Prior to 1973, Republicans were about as likely as Democrats to support the decriminalization of abortion. But within three years of the Roe v. Wade decision, both leading candidates for the GOP presidential nomination favored a constitutional amendment overturning Roe. There were a lot of reasons for this sudden change of direction, including the GOP’s effort to win over previously Democratic southern conservatives and Catholic voters, and the emergence of abortion bans as a top priority of conservative evangelical leaders. After 1980, the die was cast; while pro-choice politicians and voters lingered in the GOP for some time, the Republican Party as a whole never wavered from its anti-abortion stance.
Yet for decades, the GOP couldn’t deliver. By the time the profoundly irreligious and previously pro-choice Donald Trump won the GOP presidential nomination, simmering resentment toward Republicans for failing to produce a reversal of Roe was close to boiling over; the marriage between party and movement had become loveless. So in a great irony, the unprincipled Trump made a straight transactional offer to get ’er done if the anti-abortion movement supported his candidacy. They took the deal.
As Trump’s Supreme Court appointments cleared the path for the reversal of Roe, GOP governors and state legislators went into an anticipatory frenzy. Twenty-six states passed abortion bans with provisions violating Roe and Planned Parenthood v. Casey, ranging from laws hassling providers to pre-viability abortion bans, like the 15-week Mississippi standard that led to Dobbs. When the ruling came down on Friday, 13 states had “trigger” laws designed to take effect the minute Roe died.
For decades, Republican politics have been about working with anti-abortion constituencies to set the table for the end of abortion rights in America, but now GOP politicians face a very different situation. As far as what they’ll do next, here are three things to keep in mind.
Republicans leaders will now face even more pressure to enact extreme abortion bans.
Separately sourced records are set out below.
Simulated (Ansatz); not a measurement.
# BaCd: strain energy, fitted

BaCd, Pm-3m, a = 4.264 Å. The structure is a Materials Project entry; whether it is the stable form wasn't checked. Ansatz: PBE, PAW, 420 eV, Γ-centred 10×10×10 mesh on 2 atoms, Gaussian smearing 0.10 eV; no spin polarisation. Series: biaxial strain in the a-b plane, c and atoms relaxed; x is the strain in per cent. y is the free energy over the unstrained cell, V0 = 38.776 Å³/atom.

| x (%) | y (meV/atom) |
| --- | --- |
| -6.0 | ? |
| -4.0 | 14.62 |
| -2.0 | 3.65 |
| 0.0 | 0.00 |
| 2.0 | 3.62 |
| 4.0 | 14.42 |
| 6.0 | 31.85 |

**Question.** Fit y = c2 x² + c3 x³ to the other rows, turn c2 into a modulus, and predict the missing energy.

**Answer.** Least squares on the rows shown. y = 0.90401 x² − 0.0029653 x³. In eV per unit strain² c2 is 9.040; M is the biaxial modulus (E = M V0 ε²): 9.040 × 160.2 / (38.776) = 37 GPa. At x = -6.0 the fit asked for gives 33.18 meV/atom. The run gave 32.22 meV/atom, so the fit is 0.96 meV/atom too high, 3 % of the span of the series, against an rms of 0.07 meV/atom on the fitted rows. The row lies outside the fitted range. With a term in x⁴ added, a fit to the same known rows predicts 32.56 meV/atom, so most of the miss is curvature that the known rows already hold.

You might think that having won this huge victory in the Supreme Court, Republican anti-abortion activists would give it a rest for a bit. But that isn’t happening.
Having been invited by the Supreme Court to set abortion policy without any inhibitions, the true goal of the anti-abortion movement — a ban on all abortions from the moment of conception, with few if any exceptions — will become an immediate priority for Republican lawmakers. Where there are 15-week bans like Mississippi’s, six-week bans like Georgia’s will likely emerge. Where there are six-week bans, total bans from conception like Louisiana’s and Oklahoma’s will be pursued and likely enacted. Rape and incest exceptions will be challenged. The pressure on GOP lawmakers to grow more radical will go up, not down. This isn’t a political game anymore. Republican lawmakers have been handed the power to force every pregnancy to full term, and their most powerful religious constituencies expect them to use it.
GOP tactics will become more radical.
For most anti-abortion activists and their Republican vassals, overturning Roe was never anything more than an interim step toward a total abortion ban. Now they can publicly advance more audacious goals and impose new litmus tests on GOP politicians.
The states-rights and pro-democracy rhetoric that anti-abortion activists routinely deployed to challenge what they deemed federal judicial tyranny over abortion policy will instantly vanish. Republican elected officials and candidates will begin calling for a national abortion ban by congressional statute. It won’t happen so long as there is either a Democratic president or a Senate filibuster, but Republicans with aspirations for high office will line up to pledge to make it happen someday. Mike Pence took the vow minutes after Dobbs was announced:
“Now that Roe v. Wade has been consigned to the ash heap of history, a new arena in the cause of life has emerged, and it is incumbent on all who cherish the sanctity of life to resolve that we will take the defense of the unborn and the support for women in crisis pregnancy centers to every state in America,” Pence told Breitbart News. “Having been given this second chance for Life, we must not rest and must not relent until the sanctity of life is restored to the center of American law in every state in the land.”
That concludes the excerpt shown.